Link prediction - how to deal with new nodes in test set

Hello DGL!

I’m working on a link prediction problem with my own graph where nodes are firms (e.g., IBM) and edges indicate employee turnover between them, and of course, this is a directed graph by nature.

My current concern is that some nodes unseen in a training set (e.g., 2010) pop up in a test set (e.g., 2011). In other words, my link prediction for 2011 is based on the graph in 2010.

More specifically, for example, there are 200 firms (nodes) on the graph in 2010, but say 20 new firms appeared in the 2011 graph, meaning there are 220 nodes in 2011.

Here, the problem is the fact that the training set and test set have different numbers of nodes (200 vs. 220), and it doesn’t allow evaluating my model on the test set. (the 20 new firms have no prior “feature” vector, given it is predictive modeling.)

So, is there any way in DGL to deal with this concern?

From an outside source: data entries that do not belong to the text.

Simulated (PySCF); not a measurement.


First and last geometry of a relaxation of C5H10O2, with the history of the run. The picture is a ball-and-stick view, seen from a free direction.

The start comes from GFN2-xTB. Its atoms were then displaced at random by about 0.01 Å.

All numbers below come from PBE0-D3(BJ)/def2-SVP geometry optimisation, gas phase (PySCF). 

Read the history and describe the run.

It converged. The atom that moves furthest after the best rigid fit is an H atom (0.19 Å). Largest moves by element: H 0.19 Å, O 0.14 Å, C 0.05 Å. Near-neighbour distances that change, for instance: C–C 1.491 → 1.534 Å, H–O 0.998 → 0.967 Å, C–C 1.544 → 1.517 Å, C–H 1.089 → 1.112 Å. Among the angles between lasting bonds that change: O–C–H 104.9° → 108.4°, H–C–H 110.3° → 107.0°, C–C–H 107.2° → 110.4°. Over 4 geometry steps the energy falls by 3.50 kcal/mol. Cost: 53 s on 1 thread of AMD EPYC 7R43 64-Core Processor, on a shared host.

Hi, what you have described is called inductive learning where you train models on one graph but evaluate on another. The first thing you need to make sure is that your model supports inductive setting, i.e., your model shouldn’t have parameters tied to the trained graph (e.g., node embeddings, normalizers based on statistics of training graph, etc.). Secondly, your problem is also more complicated since the newly appeared nodes do not have features. One solution I could think of is to assign zero features first and then use diffusion transform (like the newly added SIGNDiffusion) to create some better features. Once that is done, you should be apply your model to a test graph different than the one used for training.

1 Like

Hello minjie,

Thanks for your tips, and I’ll surely look into those. Just a quick question, for “assign zero features” to new nodes, can we just let the zero features be aggregated with messages from neighbors using graph convolution layers, instead of using “SIGNDiffusion”?

Thanks again!

I was a little confused about your setup. If your test nodes do not have features, then I assume your training nodes should also not have features?